Montana State University English professor Gretchen Minton spent years traveling to every corner of Montana to trace the Big Sky Country’s two-century love affair with William Shakespeare. The result was her book, Shakespeare in Montana: Big Sky Country’s Love Affair with the World’s Most Famous Writer, which was recognized with the 2020 Montana Book of the Year and the 2020 High Plains Book Award.
Gretchen Minton frequently works with Montana Shakespeare in the Parks, adapting plays for the popular summer touring theater program. Her passion is finding ways to enable classical texts to speak about our current environmental crises.
Minton has spent more than two decades teaching and researching Shakespeare. She is also the co-founder of Montana InSite Theatre (MIST).
MIST gives insights and is on-site by using live theatre and film to create relevant performances inspired by classical texts. Their mission is to use theatre to explore current issues, including environmental degradation, climate change, politics, race, gender, and religion. They aim to stage productions in site-specific locations that in and of themselves provide context and meaning to the text and images.
Recent productions include eight scenes from a show titled A Wider Prairie as part of this year’s Tinworks Art installation, The Invisible Prairie, in North Bozeman. For the production, MIST brought another tour of actors, musicians, and storytellers performing monologues, songs, and scenes from some well-known sources and some written specifically for this production.

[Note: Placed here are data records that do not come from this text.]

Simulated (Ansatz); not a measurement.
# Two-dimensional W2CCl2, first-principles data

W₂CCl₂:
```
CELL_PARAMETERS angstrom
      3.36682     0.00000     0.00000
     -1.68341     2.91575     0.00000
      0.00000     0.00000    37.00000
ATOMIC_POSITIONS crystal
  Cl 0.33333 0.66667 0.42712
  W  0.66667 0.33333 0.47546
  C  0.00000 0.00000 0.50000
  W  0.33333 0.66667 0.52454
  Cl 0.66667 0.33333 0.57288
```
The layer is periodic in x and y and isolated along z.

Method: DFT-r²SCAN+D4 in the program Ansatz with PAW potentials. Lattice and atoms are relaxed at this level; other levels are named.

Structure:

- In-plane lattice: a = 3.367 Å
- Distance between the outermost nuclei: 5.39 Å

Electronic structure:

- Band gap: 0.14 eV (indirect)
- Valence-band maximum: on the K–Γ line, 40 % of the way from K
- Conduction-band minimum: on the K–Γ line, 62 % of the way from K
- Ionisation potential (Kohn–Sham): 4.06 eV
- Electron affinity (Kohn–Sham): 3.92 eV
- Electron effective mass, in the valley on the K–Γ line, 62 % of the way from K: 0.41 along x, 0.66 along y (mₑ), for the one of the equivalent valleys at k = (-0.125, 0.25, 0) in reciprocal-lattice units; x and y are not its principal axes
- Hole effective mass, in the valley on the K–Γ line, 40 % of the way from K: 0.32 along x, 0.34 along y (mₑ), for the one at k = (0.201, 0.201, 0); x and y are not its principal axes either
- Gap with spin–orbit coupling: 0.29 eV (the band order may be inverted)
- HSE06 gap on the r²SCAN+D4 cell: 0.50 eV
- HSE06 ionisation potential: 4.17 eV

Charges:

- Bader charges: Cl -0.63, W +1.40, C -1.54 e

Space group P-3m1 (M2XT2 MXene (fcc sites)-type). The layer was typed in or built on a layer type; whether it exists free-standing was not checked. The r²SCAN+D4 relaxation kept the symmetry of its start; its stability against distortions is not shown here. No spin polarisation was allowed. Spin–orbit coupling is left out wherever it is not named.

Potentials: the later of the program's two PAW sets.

This summer MIST observed the 400th anniversary of the publishing of Shakespeare’s First Folio with performances at Tippet Rise Art Center in Fishtail. In that production, the company took some leaves out of Shakespeare’s Folio, presenting plays that came down to us because of this remarkable publication from four centuries ago. The featured scenes, monologues, songs, and art of Leaf-Taking brought Shakespeare’s words into dialogue with the remarkable landscape and artwork of Tippet Rise.
In 2023, Minton spent four months in Townsville, Australia, as a Fulbright Scholar. She is working on an ecologically inflected adaptation of Twelfth Night that is set in North Queensland. She is currently working on a production for December 2023 in Australia.